Practical Regex Building: The Regex to Match the Files part of a Unix-Like Command (ls)

This post is part of a practical series on regex (regular expressions) in a bash shell.

Setup

Let’s make a shell script. In your favourite editor type

#!/bin/bash

And save it somewhere as test.sh. Now we need to make it executable as follows:

[ahmed@amayem ~]$ chmod +x ./testt.sh 
[ahmed@amayem ~]$ ./test.sh 

Looks good so far.

Getting the Passed Parameters

This is done with the $* or $@ parameters.

echo $*

Let’s run it with a couple of parameters and see what happens:

[ahmed@amayem ~]$ ./test.sh -A checking
-A checking

Looks good.

Processing the Passed Parameters

We will be building the regex step by step. If you wish to see the end result move on to the summary

Using sed

We will be using sed for preprocessing because it gives us the ability to change the string. For more on sed check ShellTree 1: Analyzing a one line implementation. We will be using the substitute format which looks like this:

s/pattern/replacement/

It means that the substring that matches the pattern is replaced with replacement.

Finding the regex for the files

Specifying the Lack of a Dash in the Beginning of a Word

The beginning of the files part is when we meet a word that doesn’t start with a dash. So let’s indicate a start of a word without a dash by using [^-], which matches any character other than a dash. We will use the class bracket expression [:alnum:] to indicate any alphabet or number.
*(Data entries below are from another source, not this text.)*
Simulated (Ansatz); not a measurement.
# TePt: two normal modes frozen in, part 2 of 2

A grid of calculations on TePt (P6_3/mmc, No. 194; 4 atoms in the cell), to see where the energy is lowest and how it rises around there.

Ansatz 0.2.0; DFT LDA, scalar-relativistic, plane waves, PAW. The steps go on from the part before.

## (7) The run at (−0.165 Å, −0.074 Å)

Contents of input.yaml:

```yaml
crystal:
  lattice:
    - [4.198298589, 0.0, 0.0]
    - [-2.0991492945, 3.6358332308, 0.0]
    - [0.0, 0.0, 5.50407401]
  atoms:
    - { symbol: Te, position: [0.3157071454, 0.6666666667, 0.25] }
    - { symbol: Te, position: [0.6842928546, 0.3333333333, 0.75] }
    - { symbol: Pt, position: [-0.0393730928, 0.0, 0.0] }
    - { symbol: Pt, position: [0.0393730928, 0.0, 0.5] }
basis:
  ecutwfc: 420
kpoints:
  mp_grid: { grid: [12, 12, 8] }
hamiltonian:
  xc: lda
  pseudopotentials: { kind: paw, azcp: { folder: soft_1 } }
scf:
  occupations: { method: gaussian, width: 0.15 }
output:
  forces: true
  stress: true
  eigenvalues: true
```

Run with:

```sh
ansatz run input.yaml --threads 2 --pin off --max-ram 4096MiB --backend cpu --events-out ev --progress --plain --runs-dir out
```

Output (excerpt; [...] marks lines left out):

echo $* | sed -E  "s/[^-][[:alnum:]]*/x/"

⇩

[ahmed@amayem ~]$ ./test.sh -ia -q -A i -i
-x -q -A i -i

It ignores the first dash but takes the letters after it till it hits a space. We need to indicate that the absence of a dash is in the beginning of a word, so we will use the [[:<:]] bracket expansion which means the beginning of a word. To use the [[:<:]] we will need to use extended regular expressions by adding the -E (depending on the version of sed you have you may have to use a different option like -r, check man sed) flag.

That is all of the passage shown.